The Art highlight was Seizure. Artist Roger Hiorns sealed up a disused ground floor flat, drilled a hole in the ceiling, filled it with a copper sulphate solution and left it for 3 weeks. When it was drained, if left behind a blue crystal grotto which you can now enter; quite extraordinary. Wierd Inventions in the IP centre at the at the British Library is a handful of cases displaying some of the most bizzarre things ever patented and it made me laugh out loud, as did the Beano & Dandy 70th Birthday Exhibition at the Cartoon Museum; fond memories. There were some great rock photos in the Keith Morris photo exhibition; I’d never heard of him and was amazed to see some iconic photos for LP covers, such as Elvis Costello’s ‘My Aim Is True’. The Ilumini exhibition in the crypt of a church at St Pancras was a bit hit-and-miss and didn’t really come together under the theme of light & art, but the antiqueTravel Posters at Sotherans were great.
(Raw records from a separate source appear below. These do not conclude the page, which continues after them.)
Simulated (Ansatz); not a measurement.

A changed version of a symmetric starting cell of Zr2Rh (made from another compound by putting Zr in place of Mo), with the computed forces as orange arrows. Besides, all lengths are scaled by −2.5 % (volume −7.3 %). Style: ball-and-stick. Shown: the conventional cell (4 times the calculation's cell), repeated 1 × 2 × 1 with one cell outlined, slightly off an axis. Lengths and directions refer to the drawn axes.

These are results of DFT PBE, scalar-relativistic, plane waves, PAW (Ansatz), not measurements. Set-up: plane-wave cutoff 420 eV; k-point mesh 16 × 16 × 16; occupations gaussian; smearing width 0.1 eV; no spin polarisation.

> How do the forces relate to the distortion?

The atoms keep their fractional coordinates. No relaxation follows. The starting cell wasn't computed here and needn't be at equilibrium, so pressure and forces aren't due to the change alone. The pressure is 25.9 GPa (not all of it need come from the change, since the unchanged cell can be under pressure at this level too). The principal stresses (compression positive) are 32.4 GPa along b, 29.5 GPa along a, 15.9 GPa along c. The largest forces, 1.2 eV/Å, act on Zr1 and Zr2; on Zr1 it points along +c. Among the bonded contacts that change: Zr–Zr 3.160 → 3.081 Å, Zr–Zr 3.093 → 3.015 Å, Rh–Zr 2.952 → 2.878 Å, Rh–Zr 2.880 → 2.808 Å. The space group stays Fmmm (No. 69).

Catching up with recent cinema releases I was captivated by Somers Town, a heart-warming tale of the friendship between the son of a Polish immigrant and a runaway from the Midlands. The Wackness was just that- a charming whacky coming of age tale set in NYC with a terrifically funny turn from Ben Kingsly as a dope-smoking analyst who refuses to grow up. At the Ritzy, it was shown in digital HD and the quality was sensational. I loved The Duchess; one of the best costume dramas for years which is beautifully designed and directed and has an excellent performance from Keira Knightly who up to now I hadn’t really rated. Finally, I caught up with the new Indiana Jones film and thought it was much more fun that the reviews suggested; there were some great tongue-in-cheek moments.

During a trip ‘Up North’ to check up on the Hawkins-Watsons, we went to Leeds Town Hall for their 150th birthday concert. It’s a gorgeous building and the entirely British programme contained items of significance in terms of previous performances there. In the same trip we saw Northern Ballet Theatre’s latest dance drama Two Cities, based on the Dickens novel. Though I love their style, it was a rather over-ambitious story to tell in dance, as was their Hamlet which I saw earlier this year at Sadler’s Wells.

My final Prom was a surreal experience; they had programmed a Vaughan Williams symphony and Holst’s Planets with a Xenakis 45-min percussion piece, so it was bound to end in tears! During the Xenakis, the conservatives in the seats behaved like ageing delinquents – talking, booing, and walking out. I’m afraid I had to reprimand the 70-something in H37 as I was not prepared to let his disrespect for the rest of the audience go unpunished! As it happens, I didn’t really like the Xenakis myself, but that’s not the point. At the Wigmore Hall, a recital of English song was a bit hit-and-miss; Christopher Maltman getting more hits and Joan Rogers more misses. Finzi outshone Vaugham Williams & Howells on this occasion.

Another successful opera weekend in Cardiff where quality and value continue to reign at WNO. I loved everything about their new production of Verdi’s Otello – the design (more gold and red broccade that you’ll see in your lifetime; and that was just Act 3!), the staging, the terrific chorus and orchestra and an on-form team of Dennis O’Neill, Amanda Roocroft and David Kempster (I think this is his first Iago, in which case it’s a triumph) in the lead roles. The Barber of Seville was a delightful Commedia del Arte production which didn’t look its (20+ years) age and came over sparking and fresh. Back at the Lindbury Studio at Covent Garden, an opera for children called Varjak Jaw had a lot to recommend it but as you got under half of the words it seemed to me to be rather inaccessible to its target audience. They clearly know this as they were thrusting a free synopsis into your hand before you entered the auditorium. Better vocal composition, better diction and surtitles might have helped more.

It was a good year for London Open House. Our tour of the Beefeater Distillery in Kennington (the only London Gin still distilled in London, so I’ve switched brands as a result!) was the highlight. A trip to eco-homes at BedZed in Wallington was very interesting. The tour of the 2012 Olympic site made you gasp at the scale of it all. Will Alsop’s Palestra building was a bit of a disappointment (to be honest, we didn’t feel that welcome and they didn’t try very hard). A couple more livery companies to add to my collection – The Painter Stainers and the Barber Surgeons – completed the weekend.

In the same action-packed weekend, we were lucky enought to catch a try-out of comedian Mark Thomas’ new show – mostly new material (and some old stuff he delivers so well it bears a lot of repeating) based on his new book on Coca Cola which I can’t wait to read.

I was invited to the press launch of the transfer from Australia of the stage musical of Priscilla Queen of the Desert. They’d flown over the Aussie cast during a gap in their tour and we were treated to some extracts, as a result of which I headed straight to the box office! ‘Costumes’? – I’m not sure the word does it justice!